10 SEO Best Practices for Mobile Site Migration

The sprints are lined up and the engineers are about to start coding your new mobile site when someone mentions the three letter word: S-E-O. Sadly, when asked how is it going to improve on the new mobile experience, the all too common response is, “We forgot about mobile SEO.”

Everyone knows that driving organic traffic will lower the overall cost of acquisition and generate more money. The hard part is actually doing it. Well, don’t panic – here are 10 steps to a successful mobile SEO strategy.

1. Benchmark your present SEO set up so you can find your strength and weakness as well as knowing how far you have improved.

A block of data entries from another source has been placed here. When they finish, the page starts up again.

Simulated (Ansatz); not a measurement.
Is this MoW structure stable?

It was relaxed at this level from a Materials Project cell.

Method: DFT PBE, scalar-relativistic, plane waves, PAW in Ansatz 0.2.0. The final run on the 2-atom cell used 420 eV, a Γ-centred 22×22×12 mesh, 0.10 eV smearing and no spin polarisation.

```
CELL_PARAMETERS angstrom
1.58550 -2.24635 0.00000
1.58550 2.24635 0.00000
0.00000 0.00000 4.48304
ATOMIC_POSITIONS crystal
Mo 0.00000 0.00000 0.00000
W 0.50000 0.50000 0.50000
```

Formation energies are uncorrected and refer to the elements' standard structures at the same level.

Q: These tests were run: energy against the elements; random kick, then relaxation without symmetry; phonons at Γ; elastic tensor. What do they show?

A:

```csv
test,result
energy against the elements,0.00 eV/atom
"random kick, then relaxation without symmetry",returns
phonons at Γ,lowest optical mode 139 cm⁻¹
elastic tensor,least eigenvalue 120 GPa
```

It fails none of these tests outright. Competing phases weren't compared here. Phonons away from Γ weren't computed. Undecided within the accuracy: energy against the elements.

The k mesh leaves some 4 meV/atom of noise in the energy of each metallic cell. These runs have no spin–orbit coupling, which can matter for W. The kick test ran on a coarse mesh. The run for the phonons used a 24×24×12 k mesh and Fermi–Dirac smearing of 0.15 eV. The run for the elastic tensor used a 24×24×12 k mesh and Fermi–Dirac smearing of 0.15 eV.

Start by looking at the Active Page Ratio of your site. Where is the traffic from organic search going? Look at organic search traffic and the percentage of the traffic that is going to the main categories of your site. What percentage is going to home page, product detail, and campaign landing pages? The next step is to look at click through rate, page depth, and the load performance for the pages in those categories.

The third part of benchmarking is to review your keyword target plan to make sure your current plan still matches your business goals. Check to make sure your future sitemap and semantic architecture are reflected in these keyword targets.

2. Start planning your Launch Amplification Plan.

What needs to happen to hit the ground running at launch? Who do you need to target to get inbound links? It might seem early to start thinking about this now but establishing relationships and opening communication channels always takes longer than planned.

You’ll also want to:

  • Check that third-party tools like tracking pixels are up to date
  • Update social media links
  • Update paid ads and Adword links

3. Prevent redirects from negatively affecting SEO.

These are a few things you can do:

  • Ensure there are no redirect chains
  • Ensure any internal linking doesn’t point to old URLs
  • Remove any unnecessary 301 redirects
  • Remove any canonical tags that have a 301 redirect
  • Check your 404s 

4. Ensure you’re getting the most out of your URLs.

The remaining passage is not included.